Question

A 380 g metal container, insulated on the outside, holds 190 g of water in thermal equilibrium at 22°C. A 23 g ice cube, at the melting point, is dropped into the water, and when thermal equilibrium is reached the temperature is 15°C. Assume there is no heat exchange with the surroundings. For water, the specific heat capacity is 4190 J/kg ∙ K and the heat of fusion is 3.34 × 105 J/kg. The specific heat capacity for the metal is closest to:

3440 J/kg ∙ K
2340 J/kg ∙ K
1340 J/kg ∙ K
840 J/kg ∙ K
2840 J/kg ∙ K

Answer 1

C) 1340 J/kg K

Step-by-step explanation:

This problem can be solved by applying an energy balance for the whole process. The energy is initially in the container (superscript C), the liquid water (superscript lw) and the ice or solid water (superscript sw), where the liquid water and the ice are still unmixed:

`U^c+U^(lw)+U^(sw)`

The energy is in the final state in the container and a liquid water mass which is greater than the first one.

`U^c+U^(lw)`

Without any heat transfer, the initial and the final energy must be the same, so:

`U_1=U_2`

The initial and final states are denoted with 1 and 2 subscripts respectively.

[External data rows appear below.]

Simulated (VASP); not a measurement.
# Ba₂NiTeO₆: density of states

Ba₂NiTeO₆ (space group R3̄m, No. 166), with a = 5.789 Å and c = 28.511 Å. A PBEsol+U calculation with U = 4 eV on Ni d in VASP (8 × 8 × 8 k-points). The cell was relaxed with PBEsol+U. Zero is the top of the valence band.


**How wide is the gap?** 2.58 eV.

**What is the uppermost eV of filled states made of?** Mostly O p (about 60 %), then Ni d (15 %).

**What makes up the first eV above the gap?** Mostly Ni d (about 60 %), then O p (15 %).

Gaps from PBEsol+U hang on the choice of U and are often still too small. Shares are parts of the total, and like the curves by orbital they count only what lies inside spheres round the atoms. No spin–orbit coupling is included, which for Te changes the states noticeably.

`U_1^(c)+U_1^(lw)+U_1^(sw)=U_2^(c)+U_2^(lw)`

Reorganizing, and expressing the internal energies as a product of the mass by the specific internal energy:

`U_1^(c)-U_2^(c)=U_2^(lw)-U_1^(lw)-U_1^(sw)\\m_1^(c)(u_1^(c)-u_2^(c))=m_2^(lw)u_2^(lw)-m_1^(lw)u_1^(lw)-m_1^(sw)u_1^(sw)`

Then, note that the mass of the liquid water in the final state is the sum of the initial water mass and the mass of the ice added:

`m_2^(lw)=m_1^(lw)+m_1^(sw)`.

We can replace this equation in the energy balance we had:

`m_1^(c)(u_1^(c)-u_2^(c))=(m_1^(lw)+m_1^(sw))u_2^(lw)-m_1^(lw)u_1^(lw)-m_1^(sw)u_1^(sw)\\m_1^(c)(u_1^(c)-u_2^(c))=m_1^(lw)u_2^(lw)+m_1^(sw)u_2^(lw)-m_1^(lw)u_1^(lw)-m_1^(sw)u_1^(sw)\\m_1^(c)(u_1^(c)-u_2^(c))=m_1^(lw)(u_2^(lw)-u_1^(lw))+m_1^(sw)(u_2^(lw)-u_1^(sw))`

The specific internal energy change for a temperature change without phase change can be calculated by the specific heat capacity, as the specific heat at constant volume 'Cv' is so close to the specific heat at constant pressure 'Cp' for solids and liquids. So, the specific internal energy changes
`u_1^(c)-u_2^(c)` and
`u_2^(lw)-u_1^(lw)` can be written as
`Cp^c*(T_1-T_2)` and
`Cp^(lw)(T_2-T_1)` respectively. So, our energy balance comes up:

`m_1^(c)Cp^c*(T_1-T_2)=m_1^(lw)Cp^(lw)(T_2-T_1)+m_1^(sw)(u_2^(lw)-u_1^(sw))`

Now, the internal specific energy change
`u_2^(lw)-u_1^(sw)` is an energy change which involves a phase change, so it can't be calculated as the others. However, this internal specific energy change can be calculated by steps, first melting the ice and then heating the water. When melting the ice the associated energy is the heat of fusion:
`\lambda _f` and when heating the liquid water the associated energy is (as it does not involve a phase change)
`Cp^(lw)(T_2-T_m)` where
`T_m` is the melting temperature. Bear in mind that for the calculation of
`u_2^(lw)-u_1^(sw)` we are assuming that we melt the ice obtaining liquid water at 0 ºC (the melting temperature) and then heat it to the final temperature (
`T_2`). Then, the internal specific energy change
`u_2^(lw)-u_1^(sw)` is:

`u_2^(lw)-u_1^(sw)=Cp^(lw)(T_2-T_m)+\lambda _f`

At this point, our energy balance is:

`m_1^(c)Cp^c*(T_1-T_2)=m_1^(lw)Cp^(lw)(T_2-T_1)+m_1^(sw)(Cp^(lw)(T_2-T_m)+\lambda _f)`

And our only unknown quantity is
`Cp^c`, so let's find it:

`Cp^c=(m_1^(lw)Cp^(lw)(T_2-T_1)+m_1^(sw)(Cp^(lw)(T_2-T_m)+\lambda _f))/(m_1^(c)(T_1-T_2)) \\Cp^c=(0.190kg*4190(J)/(kgK) (15-22)C+0.023kg(4190(J)/(kgK)(15-0)C+3.34*10^5(J)/(kg)))/(0.380kg(22-15)C)\\Cp^c=1336.41(J)/(kgK)`